A real founder. A real launch. Seventeen students with 90 minutes to crack it.
IE University's BSIS program brings its top cohort - 21-24 year olds from Armenia, Peru, Colombia, across Europe - to New York for immersive learning.
The ask: design something that doesn't feel like school.
Victoria Charles Koudou's family has farmed cacao in Côte d'Ivoire for generations. She'd spent years in luxury retail - Saint Laurent, Prada - before connecting those worlds: Gnakoury Cacao, a luxury chocolate brand rooted in African heritage.
She was weeks from launch. Pre-revenue. Four flavors perfected. Packaging still in flux. Interest from SSENSE, Jacquemus, Brooklyn Museum - but no clear path to market.

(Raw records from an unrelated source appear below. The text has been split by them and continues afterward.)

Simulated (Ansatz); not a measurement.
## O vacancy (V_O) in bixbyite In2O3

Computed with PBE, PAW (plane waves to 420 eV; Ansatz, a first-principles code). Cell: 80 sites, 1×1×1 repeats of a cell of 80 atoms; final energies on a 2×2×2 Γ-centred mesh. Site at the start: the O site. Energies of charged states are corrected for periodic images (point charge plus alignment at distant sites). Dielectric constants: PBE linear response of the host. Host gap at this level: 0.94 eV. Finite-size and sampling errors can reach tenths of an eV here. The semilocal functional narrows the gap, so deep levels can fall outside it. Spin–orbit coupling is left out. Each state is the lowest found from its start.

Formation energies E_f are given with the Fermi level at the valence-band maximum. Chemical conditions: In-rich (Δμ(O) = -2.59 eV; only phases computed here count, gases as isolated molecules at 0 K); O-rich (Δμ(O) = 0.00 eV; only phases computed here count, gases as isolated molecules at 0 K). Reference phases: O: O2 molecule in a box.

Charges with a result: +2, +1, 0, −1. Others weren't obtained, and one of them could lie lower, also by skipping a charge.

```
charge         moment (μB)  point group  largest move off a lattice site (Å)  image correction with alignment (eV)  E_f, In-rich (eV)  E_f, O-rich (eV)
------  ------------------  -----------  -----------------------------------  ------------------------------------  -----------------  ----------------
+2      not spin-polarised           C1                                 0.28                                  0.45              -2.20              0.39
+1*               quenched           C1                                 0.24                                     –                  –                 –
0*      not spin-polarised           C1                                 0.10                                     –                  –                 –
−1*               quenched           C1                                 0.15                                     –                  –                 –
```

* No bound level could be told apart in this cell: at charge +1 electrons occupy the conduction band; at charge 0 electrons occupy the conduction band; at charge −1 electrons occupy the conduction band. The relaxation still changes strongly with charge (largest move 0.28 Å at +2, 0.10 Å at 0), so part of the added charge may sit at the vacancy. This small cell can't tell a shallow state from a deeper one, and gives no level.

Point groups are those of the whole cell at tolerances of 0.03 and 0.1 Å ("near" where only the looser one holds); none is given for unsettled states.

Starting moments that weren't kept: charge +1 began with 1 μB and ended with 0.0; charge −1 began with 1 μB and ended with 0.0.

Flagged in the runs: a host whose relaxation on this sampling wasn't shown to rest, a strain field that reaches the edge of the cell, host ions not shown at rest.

The question she brought wasn't hypothetical: how do you launch a luxury brand when you're competing with established players, working lean, and unwilling to compromise on design or mission?
We positioned Victoria as client, not guest lecturer. Students became her go-to-market team - responsible for decisions she was genuinely weighing.
The sprint moved through four zones:
- Brand Spine - Teams drew tension tiles (Legacy vs. Disruption, Mission vs. Margin) and defined their strategic posture in ten words. Not a mission statement exercise - a forcing function.
- Cultural Signals - Cards surfaced market forces: Quiet Luxury holding steady, Preorder Backlash rising, Founder Fatigue setting in. Teams mapped how their strategy would hold if trendsflipped.
- GTM Studio - Five decisions, each with tradeoffs. Launch posture: flag-planting or whisper drop? Conversion logic: aesthetic signal or mission alignment? Activation stack across four months with one move under $2K and one requiring a partner.
- Pre-Mortem & Wildcards - A skeptical investor. A cultural critic questioning authenticity. Then mid-pitch: Jacquemus wants 1,000 bars next week. Do you say yes?
One student captured the design intent exactly: "What I liked the most - and the most challenging - was the bonus round. It took us to recognize the flaws in our GTM."
Another noted what made it different from typical coursework: "Framework is fun while tackling key issues. Appreciate the entries for more creative thinking, which is usually out of scope."
When asked what was most valuable, the answers kept circling back to the same things:
"Using a real startup."
The ones that required us to make trade offs."
"The chance to discuss ideas and collaborate."
And Victoria walked away with four distinct approaches to her actual launch - pressure-tested by people with no reason to be polite.